RP FOREIGN DEBT HITS $56B AS OF JUNE
MANILA, October 3, 2005 (STAR) By Donnabelle L. Gatdula - The Philippines’ foreign debt stock stood at $56 billion as of end-June 2005, a slight decline from the $56.3 billion recorded in the same period last year, Bangko Sentral ng Pilipinas (BSP) data show.
The outstanding external debt approved and registered by the BSP for the six-month period, however, was higher by 1.3 percent over the $55.4 billion level in March 2005.
The BSP attributed the growth in debt stock during the quarter mainly to net inflows from foreign borrowings (excess of availments over principal repayments) of more than $1 billion which were partially offset by negative foreign exchange revaluation adjustment of $780 million.

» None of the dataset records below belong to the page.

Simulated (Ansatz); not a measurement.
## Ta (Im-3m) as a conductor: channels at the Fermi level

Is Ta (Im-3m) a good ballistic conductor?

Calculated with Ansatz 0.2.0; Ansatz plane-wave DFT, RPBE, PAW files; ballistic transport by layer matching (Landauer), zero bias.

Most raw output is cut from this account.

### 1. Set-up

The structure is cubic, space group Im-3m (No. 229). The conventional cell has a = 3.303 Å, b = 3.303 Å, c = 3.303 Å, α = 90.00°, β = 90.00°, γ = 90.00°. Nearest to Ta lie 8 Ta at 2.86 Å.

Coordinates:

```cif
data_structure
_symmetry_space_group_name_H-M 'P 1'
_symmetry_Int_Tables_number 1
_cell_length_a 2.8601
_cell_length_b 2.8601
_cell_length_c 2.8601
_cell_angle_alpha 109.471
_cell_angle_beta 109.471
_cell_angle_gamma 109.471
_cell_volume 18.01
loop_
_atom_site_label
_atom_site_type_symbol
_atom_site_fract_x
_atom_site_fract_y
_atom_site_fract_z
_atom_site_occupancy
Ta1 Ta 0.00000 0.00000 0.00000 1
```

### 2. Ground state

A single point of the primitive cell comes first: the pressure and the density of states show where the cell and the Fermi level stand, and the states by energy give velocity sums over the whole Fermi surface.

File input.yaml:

The decline in the June 2005 level versus June 2004 figure, was due to net principal repayments of external obligations done during the first six months of this year.
Based on the BSP data, bulk or 89 percent of the country’s debt stock are in medium-to-long-term (MLT) maturities, loans, with original tenors of more than one year, had weighted average maturity of 17.6 years.
Public sector borrowings, have a longer average term of almost 20 years compared to 10.8 years for the private sector.
As of end-August 2005, BSP reported that the country’s gross international reserves (GIR) amounted to $17.94 billion.
The GIR level for the first eight months of the year represented 2.9 times the level of short-term debt under the original maturity concept, and 1.7 times of short-term debt based on the remaining maturity concept.
Short-term accounts under the remaining maturity concept consist of loans with original maturities of one year or less plus amortizations on medium and long-term accounts falling due within the next 12 months from the reference period, in this case June 2005.
External liabilities of the public sector represented 68.2 percent of total, with the balance pertaining to the private sector.
The country’s continuing access to a wide investor base was evident in the diversified creditor profile of outstanding liabilities.
Multilateral and bilateral institutions accounted for 41.7 percent of country’s total external debts, followed by foreign holders of bonds and notes at 31.7 percent, and foreign banks and other financial institutions, 21.5 percent. The rest of the creditors (5.1 percent) were mostly suppliers/exporters.
Gross disbursements on medium-and long-term accounts during the second quarter of the year exceeded $1.3 billion, with 69 percent going to the public sector to help finance payments on foreign currency obligations as well as infrastructure and social services projects.
The remaining 31 percent were in the form of private sector drawings mainly for relending and for projects in the transportation, communications and power generation sectors.
At the onset of 2004, offshore banking units (OBUs) operating in the country were reclassified as residents in monetary and financial statistics. As such, offshore borrowings of OBUs are included in the country’s foreign debt statistics, even those whose proceeds are fully relent/invested offshore.During the second quarter, a sizeable amount of such borrowing was observed, increasing the foreign debt by $316 million.
As a ratio of the country’s aggregate output or gross national product (GNP), total external debt in June 2005 was estimated at 56 percent, down by 8.2 percentage points from 64.2 percent in June 2004.
This development indicates an improvement in the country’s capacity to service its maturing foreign obligations on a continuing basis.
For the first half of the year, the country’s debt service ratio (DSR) was recorded at 13.23 percent. DSR refers to the percentage of principal and interest payments relative to the country’s exports of goods and services and income.
According to BSP, the ratio is well below the 20 percent international benchmark.
"It shows that the country has sufficient foreign exchange earnings to meet immediately maturing foreign obligations," BSP governor Amando Tetangco Jr. said.